Cluster Addressing and Topology Management

This section describes the addressing models supported by the Analytics SDKs for access to Enterprise Analytics clusters, outlines pros and cons for each, and provides best-practice operational procedures for handling cluster topology changes such as adding or removing nodes. It also covers configuration settings that can help ensure smooth failover and rebalance operations.

Analytics SDK Addressing Methods

Enterprise Analytics supports three primary ways for client applications to connect to a cluster:

Active Load Balancer

A Layer-7 load balancer actively probes the health of Enterprise Analytics nodes and routes traffic only to healthy nodes. Clients resolve a DNS hostname that maps to one or more load balancer nodes via A records.

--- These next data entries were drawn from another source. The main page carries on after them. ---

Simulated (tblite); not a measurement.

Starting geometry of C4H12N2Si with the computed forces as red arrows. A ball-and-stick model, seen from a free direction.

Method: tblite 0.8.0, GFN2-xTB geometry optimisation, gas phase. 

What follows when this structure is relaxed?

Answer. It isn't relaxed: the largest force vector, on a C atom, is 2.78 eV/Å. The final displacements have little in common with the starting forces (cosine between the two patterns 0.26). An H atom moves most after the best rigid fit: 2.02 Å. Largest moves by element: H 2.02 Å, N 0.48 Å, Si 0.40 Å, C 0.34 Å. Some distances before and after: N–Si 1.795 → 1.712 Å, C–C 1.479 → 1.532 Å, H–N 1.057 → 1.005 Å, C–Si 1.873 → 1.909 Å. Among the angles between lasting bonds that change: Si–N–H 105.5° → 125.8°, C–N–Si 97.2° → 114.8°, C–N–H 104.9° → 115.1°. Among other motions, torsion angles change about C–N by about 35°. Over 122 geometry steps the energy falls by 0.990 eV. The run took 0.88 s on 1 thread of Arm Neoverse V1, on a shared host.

Example SDK Connection String

https://ea-cluster.example.com

Recommended to configure load balancer listeners on :80 for HTTP and :443 for HTTPS, so SDK clients can omit the port in the connection string.
The ea-cluster.example.com hostname should resolve only to the load balancer VIP (or redundant IPs), not directly to backend node IPs.
In the event legacy SDK connectivity is required, compatible access to the cluster (exposing memcached ports for all nodes) will also need to be provided.

Pros

Timely remove of a failed nodes due to active health checks
Reduced burden on admins to manually manage node availability, thanks to active health checks
Can be made highly available with multiple load balancer instances
Can perform SSL offloading (if desired)

Cons

Requires additional infrastructure (load balancer instances, configuration, maintenance)
Potential single point of failure if load balancer itself is not highly available
Misconfigured health checks can cause false positives or delayed failover

Passive Load Balancer

A Layer-4 or TCP-level load balancer that distributes connections without actively probing node health. Failover is handled by connection retries from the client until manual intervention. Clients resolve a DNS hostname that maps to one or more load balancer nodes via A records.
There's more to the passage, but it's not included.